The final paragraph, the conclusion, should reflect the writer’s new understanding, or the importance of the event or experience described. For example, the author may conclude that learning to swim has helped him or her to feel more confident about his or herself in other new situations. Basically, explain how this event or experience has changed you.
The essay should be well-organized as any other essay (see format).
The writing should be lively and interesting by engaging the reader’s interest by adding significant details and personal observations. Sharing personal thoughts and feelings will invite the reader into the writer’s world and make them care about the writer’s experiences.
*Revising your narrative essay:
After spending time away from the draft of your narrative essay, read through the essay and think about whether the writing effectively recreates the experience for your readers.
Ask other people to read through the essay and offer their impressions.
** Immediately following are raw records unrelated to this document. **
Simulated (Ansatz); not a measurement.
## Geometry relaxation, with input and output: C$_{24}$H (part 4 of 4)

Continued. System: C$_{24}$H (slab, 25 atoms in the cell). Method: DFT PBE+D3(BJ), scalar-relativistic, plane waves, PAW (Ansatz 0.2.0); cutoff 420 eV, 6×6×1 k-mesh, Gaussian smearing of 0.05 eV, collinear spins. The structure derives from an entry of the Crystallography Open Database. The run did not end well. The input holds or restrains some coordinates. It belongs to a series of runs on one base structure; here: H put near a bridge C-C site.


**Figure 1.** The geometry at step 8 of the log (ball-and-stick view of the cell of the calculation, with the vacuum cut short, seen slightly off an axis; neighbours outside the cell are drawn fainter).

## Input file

Identify where more details and descriptions are needed.
Identify and consider removing any information that seems to distract from the focus and main narrative of the essay.
Think about whether you've presented information in the most effective order.
*Prompts for your narrative essay:
A childhood event. Think of an experience when you learned something for the first time, or when you realized how important someone was for you.
Achieving a goal. Think about a particularly meaningful achievement in your life. This could be something as seemingly minor as achieving a good grade on a difficult assignment, or this could be something with more long-lasting effects, like getting the job you desired or getting into the best school to which you applied.
A failure. Think about a time when you did not perform as well as you had wanted. Focusing on an experience like this can result in rewarding reflections about the positive emerging from the negative.
A good or bad deed. Think about a time when you did or did not stand up for yourself or someone else in the face of adversity or challenge.
A change in your life. Think about a time when something significant changed in your life. This could be anything from a move across town to a major change in a relationship to the birth or death of a loved one.
A realization. Think about a time when you experienced a realization. This could be anything from understanding a complicated math equation to gaining a deeper understanding of a philosophical issue or life situation.
Basic Format of a Narrative Essay
Paragraph #1-The Introduction
Begin with an attention grabber that captures your reader’s interest.
Ex: Sometimes it takes something terrible to realize what is important in life.
Follow with 2-3 sentences that lead up to your thesis statement.
State your thesis statement-this should clearly state the experience or event that you will describe and its significance. Do not begin telling the details of your story yet.
Example: Although my sister and I have sometimes not seen eye-to-eye at times, it took her being horribly sick to make me realize how much she truly means to me.
Paragraph #2-4 Body Paragraphs-Your story.
Begin each paragraph with a topic sentence. Begin this sentence with a TRANSITION that show the order that the events occurred (First, Later, In the end, Second, Third, etc.) and the details of your story.
The day first began like any other day.
Later that day, my sister began to feel worse and my family and I began to worry.
After a day of much distress, my sister finally began to feel better.
This is where you tell your story. Just like any story you read, you need to make sure to have a clear beginning, middle, and an end. Make sure to describe people and places involved with vivid details.
A story has to follow some logical pattern. Chronological is the easiest one. - With every new paragraph underline the significance of experience and the universal truth the story brings to the audience.
Use descriptive language. This is made possible by using figurative language (similes, metaphors, personification), sensory words (use your 5 senses to place your reader where you are) and vivid words (smiled brightly, explained softly).
Paragraph #5: The Conclusion
The Conclusion is just as important as the Introduction; It is the last impression your reader will get of your story.
Begin by re-stressing the importance of your thesis. Be careful not to use the same wording.
Reflect on the larger meaning or importance of the experience described. Basically, what was the point of your story? Explain the new understanding and why/how this experience or event has a permanent effect on you.
Example: This day may have been horrible, but sometimes it is through the horrible events in life that people begin to value the best in life.